WHAT? SOLD OUT? SOLD OUT? THAT DRIVES ME CRAZY!!!!!!! I CAN”T TAKE IT. SOLD OUT? THE PRESSURE, I CAN’T HANDLE THIS PRESSURE!!!!!
Yet one more example of UH selling out. Big surprise!
See UHPA’s endorsements of Mufi Hanneman and Ed Case for other recent examples!
A similarly well-attended lecture at Orvis Auditorium at the University of Hawaii- Manoa campus was filled to such sold-out capacity just last Tuesday night at 6.
President M R C Greenwood introduced a one hour lecture by the Columbia University economist Joseph Stiglitz (see http://www.wikipedia.org/wiki/Joseph_Stiglitz), former chair of Clinton’s Council of Economic Advisers and author of the 2010 book “Freefall: America, Free Markets, and the Sinking of the World Economy.” It was spot on. Even the Governor and his wife were there.

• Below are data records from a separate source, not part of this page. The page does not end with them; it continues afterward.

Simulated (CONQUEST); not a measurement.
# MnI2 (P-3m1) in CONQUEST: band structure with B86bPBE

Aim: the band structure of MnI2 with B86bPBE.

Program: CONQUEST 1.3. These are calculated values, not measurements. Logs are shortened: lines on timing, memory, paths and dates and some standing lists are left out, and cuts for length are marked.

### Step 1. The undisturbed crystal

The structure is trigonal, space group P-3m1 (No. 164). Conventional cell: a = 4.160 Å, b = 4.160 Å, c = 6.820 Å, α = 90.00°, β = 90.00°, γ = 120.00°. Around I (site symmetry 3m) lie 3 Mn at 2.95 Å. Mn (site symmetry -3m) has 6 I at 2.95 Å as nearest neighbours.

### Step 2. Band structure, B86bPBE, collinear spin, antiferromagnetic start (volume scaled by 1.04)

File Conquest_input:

Absolutely every seat in Orvis was filled, and, as if to accentuate a trending new popularity of UH lectures, as well as the spirit of American innovation as one theme of this lecture, the entire stage behind the speaker became spontaneous seating for an overflow crowd of at least another hundred.
Garfield,
My local sensibility prompts me to disagree slightly with a minor point in your presentation. Professor Stiglitz explicitly said if the lecture had been held on his home campus of Columbia, the extra crowd would have been kicked out of the room. He complimented HAWAII, not America, for taking an innovative approach to the problem by allowing the extra 60 (or so) people to huddle on the stage.
Forgive me for displacing your American chauvinism with my Hawaii chauvinism. But I think my interpretation has the backing of Dr. Stiglitz.